Home Arts and Leisure Peyton Place – A Town, Its Scandals and the Woman Who Told the World

Peyton Place – A Town, Its Scandals and the Woman Who Told the World


The dirty novel Peyton Place landed like a bombshell in 1956, a surprise hit by an unknown author. The critics panned it, the public loved it, the town it pictured resented it – and for the next 13 years it was a staple of American entertainment.

Grace Metalious

Grace Metalious

Peyton Place became shorthand for secret scandals, mostly involving sex. Its author, Grace Metalious, was a New Hampshire schoolteacher’s wife whose own scandals were anything but secret. She was a mother of three and, by all accounts, a lousy housewife who drank, swore, wore baggy jeans and cheated on her husband.
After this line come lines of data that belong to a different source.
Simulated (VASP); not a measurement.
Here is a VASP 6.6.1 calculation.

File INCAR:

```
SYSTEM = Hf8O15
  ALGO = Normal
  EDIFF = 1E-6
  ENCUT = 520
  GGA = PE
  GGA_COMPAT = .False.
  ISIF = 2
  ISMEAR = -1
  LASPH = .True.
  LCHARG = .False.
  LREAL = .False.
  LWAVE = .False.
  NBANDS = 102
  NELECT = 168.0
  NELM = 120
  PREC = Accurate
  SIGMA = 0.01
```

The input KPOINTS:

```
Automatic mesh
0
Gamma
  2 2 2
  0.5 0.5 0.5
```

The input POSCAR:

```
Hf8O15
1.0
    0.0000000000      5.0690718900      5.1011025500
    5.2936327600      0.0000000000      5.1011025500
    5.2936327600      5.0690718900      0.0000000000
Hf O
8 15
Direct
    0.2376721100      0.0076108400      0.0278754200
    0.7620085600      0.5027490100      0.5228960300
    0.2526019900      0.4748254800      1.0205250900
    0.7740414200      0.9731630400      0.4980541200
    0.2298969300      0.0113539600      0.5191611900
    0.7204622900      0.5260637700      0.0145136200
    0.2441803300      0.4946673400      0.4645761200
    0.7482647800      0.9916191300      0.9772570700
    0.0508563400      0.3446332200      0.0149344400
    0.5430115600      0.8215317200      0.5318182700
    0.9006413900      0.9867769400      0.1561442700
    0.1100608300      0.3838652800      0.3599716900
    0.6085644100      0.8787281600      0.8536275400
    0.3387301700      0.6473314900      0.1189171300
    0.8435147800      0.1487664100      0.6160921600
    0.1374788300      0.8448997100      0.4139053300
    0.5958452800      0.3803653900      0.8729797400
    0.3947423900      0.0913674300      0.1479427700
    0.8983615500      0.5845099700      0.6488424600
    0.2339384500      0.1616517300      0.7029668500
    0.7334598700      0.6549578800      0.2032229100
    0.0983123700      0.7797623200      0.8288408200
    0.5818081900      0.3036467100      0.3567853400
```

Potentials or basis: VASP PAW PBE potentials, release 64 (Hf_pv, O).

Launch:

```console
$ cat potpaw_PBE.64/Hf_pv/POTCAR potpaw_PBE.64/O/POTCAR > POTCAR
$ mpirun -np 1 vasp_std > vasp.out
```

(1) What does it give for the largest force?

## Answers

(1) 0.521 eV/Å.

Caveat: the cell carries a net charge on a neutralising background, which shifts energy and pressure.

She based some of Peyton Place on the town she lived in with her family, Gilmanton, N.H.

“To a tourist these towns look as peaceful as a postcard picture,” Metalious once said.  “But if you go beneath that picture, it’s like turning over a rock with your foot — all kinds of strange things crawl out.”

The people of Gilmanton felt victimized by Peyton Place, but it was Grace Metalious who was the book’s real victim.

Grace Metalious

Metalious was born Grace de Repentigny on Sept. 8, 1924, to poor Franco-American parents in Manchester, N.H. Her father, a merchant seaman, left the family when she was 10.

She graduated from Central High School, married George Metalious at 19, and gave birth to three children. Since her childhood she dreamed of being a writer. She began writing Peyton Place at 30, while George taught school in Gilmanton.


Scene from Peyton Place, the film

The fictional town of Peyton Place has shady streets, white church steeples, traditional New England houses and brick mills along the Connecticut River. But beneath the bucolic surface lurk ugly secrets.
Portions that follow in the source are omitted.